The document at stake was apparently a matter of legal procedure, entered into the maxi-trial shortly before the appeal hearing ended in March 2008. It requested a suspension of the entire trial, and that it be referred from Naples to another jurisdiction, because of the influence that Saviano and Capacchione were said to “wield over the judges with their writing”.
“The mafia does not make its threats directly,” explains Saviano. “They don’t issue a fatwa like Iran or Isis. Mafia semantics are complex and coded, and their menaces are made at a diagonal.”
He cites a famous foreboding made by Cosa Nostra boss Michele – Il Papa (the Pope) – Greco during the Sicilian maxi-trial of the 1980s: “Greco said to the court: ‘We wish your justice to be serene, and that this serenity will accompany you throughout your life.’ It sounds like a blessing, but it wasn’t, it was a threat [to jurors and prosecutors],” says Saviano.
“And with this manoeuvre in 2008,” he explains, “Bidognetti was saying that if he and his fellow mafiosi were convicted in that court, Rosaria and I would be complicit. And that if the mafiosi were acquitted, they would regard us – Rosaria reporting at local level, me nationally – as part of the attempt to prosecute them.
“This threat was, and still is, unique in criminal history. It labelled us as enemies of the defendants, whose work as journalists had urged the state into action against them. According to them, it was I who was a menace to the course of justice in Naples, not them, the killers awaiting judgment.”
The threat was made in an atmosphere of extreme menace: while the maxi-trial called more than 500 witnesses, and handed down more than 700 years of jail terms, five people involved in the case were murdered.

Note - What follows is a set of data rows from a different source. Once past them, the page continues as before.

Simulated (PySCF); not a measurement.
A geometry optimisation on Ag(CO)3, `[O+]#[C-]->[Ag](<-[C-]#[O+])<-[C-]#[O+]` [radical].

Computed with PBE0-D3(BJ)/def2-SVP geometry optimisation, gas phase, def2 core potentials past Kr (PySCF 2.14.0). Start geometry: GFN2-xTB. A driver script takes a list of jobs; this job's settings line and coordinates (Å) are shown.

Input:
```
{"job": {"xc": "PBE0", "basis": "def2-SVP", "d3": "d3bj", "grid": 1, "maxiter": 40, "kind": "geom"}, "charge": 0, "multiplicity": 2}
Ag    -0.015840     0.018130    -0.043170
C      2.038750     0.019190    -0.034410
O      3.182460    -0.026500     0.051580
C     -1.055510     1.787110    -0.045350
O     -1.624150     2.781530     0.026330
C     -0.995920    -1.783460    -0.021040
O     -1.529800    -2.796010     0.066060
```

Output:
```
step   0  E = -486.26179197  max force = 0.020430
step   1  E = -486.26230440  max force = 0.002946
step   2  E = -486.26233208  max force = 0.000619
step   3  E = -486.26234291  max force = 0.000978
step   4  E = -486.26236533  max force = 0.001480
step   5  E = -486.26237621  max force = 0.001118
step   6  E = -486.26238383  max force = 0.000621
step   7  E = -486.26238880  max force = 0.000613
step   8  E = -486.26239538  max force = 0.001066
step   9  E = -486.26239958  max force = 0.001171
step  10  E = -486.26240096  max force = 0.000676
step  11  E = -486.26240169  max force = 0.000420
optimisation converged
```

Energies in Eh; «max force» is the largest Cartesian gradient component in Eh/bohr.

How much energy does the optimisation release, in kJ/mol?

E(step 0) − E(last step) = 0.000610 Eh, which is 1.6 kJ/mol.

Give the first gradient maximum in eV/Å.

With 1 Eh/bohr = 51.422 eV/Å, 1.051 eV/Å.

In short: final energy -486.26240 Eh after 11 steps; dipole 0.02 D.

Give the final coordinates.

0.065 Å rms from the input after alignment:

The maxi-trial had coincided with publication in 2006 of Saviano’s bestselling book Gomorrah, which revealed the Camorra’s operations and had infuriated the mafia. Saviano was put under guard, and this was augmented after the 2008 legal manoeuvre; both the clans and the journalists knew exactly what it meant. “It was coded, but clear,” says Saviano.
Capacchione, who served as a deputy for Italy’s Democratic party from 2013 to 2018, told the Ansa news agency last week: “They were real death threats against us.”
Last week’s judgment in Rome seals Saviano’s and Capacchione’s argument as legal fact, ruling the content of the referral request to be a threat and crime.
Bidognetti, who is serving several life sentences, was given 18 months for threatening the journalists, and Santonastaso, who has a previous conviction for aiding and abetting the mafia, 14 months. The judges have 90 days to publish their reasoning.
“They are token sentences,” says Saviano, “but so important in establishing what has caused me to live the life I have lived, and lost: constantly surveilled, hunted, watched, under protection, and wondering what life I would be living had these threats not been issued.”
He adds: “This has taken 13 years for us to prove this. Thirteen years of living like this. It’s hard for an Anglo-Saxon public to understand how long these trials can take.” Delays in the process are due to adjournments and debates over jurisdiction.
The threat and judgment, says Saviano, “also demonstrate how the mafia, with this court manoeuvre, regards the perimeters of journalism, and the implied instruction that a journalist ‘do a good job’ so far as they are concerned. They know this is a democracy, that there will be an article about a murder or an arrest, but that’s the limit. Then they come into court and say what they always say: everything happens, but we didn’t do it. Cosa Nostra exists, but we do not exist. And they expect us to report that.
“But what does it mean to go beyond the limit? What if a journalist investigates the facts in relation to one another, and draws up a map of the mafia’s economic interests and institutional and political relations? Then, one crosses the line, exceeds the limit.”
Writing in Corriere della Sera last week, Saviano paid tribute to Capacchione – “who has dedicated a large part of her life to reporting on the Casalesi clan with courage and determination” – his lawyers and media colleagues who had brought and followed the proceedings throughout.
Saviano calculates: “Why would Bidognetti, already serving several life sentences, spend 13 years defending himself against this charge of making a threat against me? It’s because so long as I live, his threat has failed. Therefore he has to pretend he didn’t issue it. So long as I live, he loses kudos; he loses credibility in the eyes of his mates and rivals.
“Bidognetti threatened Saviano, and Saviano still lives,” reflects the writer. “In the eyes of my enemies, my most egregious fault is that I am still alive. This week is a victory for the power of the word, not mine or even Rosaria’s. But when I walked out of that courtroom on Monday, I did think – as I wrote in the final line of Gomorrah – damned bastards, I’m still alive.”